The :from-oid argument to make-instance overrides some of the normal make-instance behavior by inhibiting all initform initialization as the object's slots are assumed to be properly initialized from the original call to make-instance.

4.3.4 Using Transient Slots

What about transient slots? Transients slots are tied to the placeholder object where their storage is allocated. While the persistent slots are permanently stored in the data store, transient slots can be garbage collected when all memory references have been dropped, even if database references exist.
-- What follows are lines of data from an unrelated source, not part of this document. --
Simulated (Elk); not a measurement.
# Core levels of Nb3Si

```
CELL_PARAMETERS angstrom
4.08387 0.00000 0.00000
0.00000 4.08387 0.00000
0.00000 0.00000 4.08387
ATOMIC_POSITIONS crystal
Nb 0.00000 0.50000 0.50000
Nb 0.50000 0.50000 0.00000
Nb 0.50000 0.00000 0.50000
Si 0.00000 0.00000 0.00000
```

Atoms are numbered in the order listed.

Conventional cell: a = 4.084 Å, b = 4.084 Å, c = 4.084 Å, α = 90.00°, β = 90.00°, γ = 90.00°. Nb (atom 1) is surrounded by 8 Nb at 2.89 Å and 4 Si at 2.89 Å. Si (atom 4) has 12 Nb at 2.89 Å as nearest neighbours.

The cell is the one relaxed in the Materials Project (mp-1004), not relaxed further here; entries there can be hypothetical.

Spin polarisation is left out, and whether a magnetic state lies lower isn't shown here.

After collection, if you retrieve an object from the store, its transient slots will be reset to the slot initforms from the class definition. You can only reliably use :initargs to initialize transient or persistent slots during the initial call to make-instance or when manually creating the instance from an oid.

Here is an example illustrating the ephemeral nature of transient slots:

     (setf pobj1 (make-instance 'my-pclass :pslot1 1 :tslot3 3))
     => #<MY-PCLASS>
     
     (pslot1 pobj1) => 1
     (pslot2 pobj1) => 'two
     (tslot1 pobj1) => 3
     
     (add-to-root 'pobj1 pobj1)
     
     (setf pobj2 (get-from-root 'pobj1))
     => #<MY-PCLASS>
     
     (pslot1 pobj2) => 1
     (pslot2 pobj2) => 'two
     (tslot1 pobj2) => 3
     
     (setf pobj1 nil)
     (setf pobj2 nil)
     (gc)
     
     (setf pobj3 (get-from-root 'pobj1))
     (pslot1 pobj2) => 1
     (pslot2 pobj2) => 'two
     (tslot1 pobj2) => 'three

The implications of this behavior is that you need to think carefully about how to use employ transient values. Essentially you cannot make assumptions about the state of transient values in objects loaded from the store unless you know that they were loaded at some point in time and cannot be GC'ed (i.e. they are stored in a list or hash table).

A good policy is to initialize transient values using an :after method on initialize-instance. This allows you to initialize transient values using either system defaults or persistent slot values. That way you can ensure that the transient slots are always in a consistent state when accessed by the application, regardless of when the placeholder object was recreated.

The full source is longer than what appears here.